The technology already exists in our pockets. The same AI that tells you the quickest route to work could redirect tourists from overcrowded hotspots to hidden gems, considering not just traffic patterns but seasonal flows, environmental carrying capacity, and personal preferences.
But AI in tourism isn't without its challenges. Will AI guide us to new experiences or further push us to only experience those we feel safe with? In other words, will it further enhance the "Netflix effect"; where recommendation algorithms guide us to just more of what we know we like, or will AI help us to try something new?
While AI recommendations may support increasingly sophisticated personalisation of out-of-home experiences, I believe it wraps us in an experiential security blanket. We take less courageous decisions and we don't allow for serendipity - those chance encounters with people and places that have the opportunity to delight us, or provide the base of a holiday horror story. Both of which are memorable and authentic.

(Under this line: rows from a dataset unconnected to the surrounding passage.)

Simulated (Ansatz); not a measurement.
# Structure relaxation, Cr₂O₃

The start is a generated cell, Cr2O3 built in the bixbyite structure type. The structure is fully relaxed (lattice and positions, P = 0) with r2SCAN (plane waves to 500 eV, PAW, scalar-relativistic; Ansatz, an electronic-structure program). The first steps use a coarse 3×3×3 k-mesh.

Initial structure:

Yet AI also offers remarkable potential for democratising access to our incredible landscapes. Real-time translation could help multilingual tour groups, while audio descriptions could make the wilderness accessible to visually impaired visitors. Cape Nature's voice mapping technology exemplifies this thoughtful integration, offering "the podcast of your walk" while preserving the solitude that makes wilderness special.
Often travel is about connections both personal and societal and experiences whether fantastic or horrific. Don't let AI make travel so safe that it removes the human connection.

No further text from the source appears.